Colorado schools hit with large open records request
June 7, 2010
FORT COLLINS, Colo. (AP) – The Colorado attorney general’s office has asked more than 150 school districts for thousands of documents to help the state fight a lawsuit over school funding.
Early estimates from about a fourth of those districts say it will cost at least $300,000 in staff time and other costs to compile the records. The other districts haven’t submitted estimates.
The request, reported Sunday by the Fort Collins Coloradoan, was made under the Colorado Open Records Act.
State law allows government agencies to charge $20 an hour for time and 25 cents per page copied for documents under the Open Records Act.
It wasn’t clear how much the state would end up paying the schools. The attorney general is willing to pay “reasonable costs and fees” allowed under the law, said Mike Saccone, a spokesman for Attorney General John Suthers.
Saccone said the attorney general’s office is willing to send employees with scanners to individual districts to reduce copying costs.
“We are taking every step to make this non-burdensome,” he said.
Saccone said the documents are necessary to defend against a suit by about 20 districts alleging the state isn’t meeting its constitutional requirements for school funding.
The districts asked to provide the documents aren’t plaintiffs. Requests for documents from opposing sides court cases is usually handled through the pretrial discovery process.

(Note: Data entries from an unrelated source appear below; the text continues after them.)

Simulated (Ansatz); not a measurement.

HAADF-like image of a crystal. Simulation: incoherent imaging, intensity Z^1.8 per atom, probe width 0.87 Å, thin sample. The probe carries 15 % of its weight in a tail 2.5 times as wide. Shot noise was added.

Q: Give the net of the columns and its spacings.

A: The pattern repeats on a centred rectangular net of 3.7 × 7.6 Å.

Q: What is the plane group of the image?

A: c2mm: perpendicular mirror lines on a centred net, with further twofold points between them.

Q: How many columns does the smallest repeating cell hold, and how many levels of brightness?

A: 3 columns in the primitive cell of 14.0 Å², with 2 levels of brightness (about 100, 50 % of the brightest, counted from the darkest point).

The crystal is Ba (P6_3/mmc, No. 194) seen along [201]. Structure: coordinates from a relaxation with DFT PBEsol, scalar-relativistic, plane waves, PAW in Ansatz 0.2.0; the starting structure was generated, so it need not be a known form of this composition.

Kathy Gebhardt, lead attorney for the plaintiffs, said she was concerned by the size of the records request.
“That’s money that would go to kids and that would help with education instead of copying and scanning,” she said.
The lawsuit was filed in 2005 by 14 districts in the San Luis Valley and a number of parents. Six other districts, including large ones in Denver, Colorado Springs and Jefferson County, joined later.
After several rulings on appeal, the case could go to trial next year.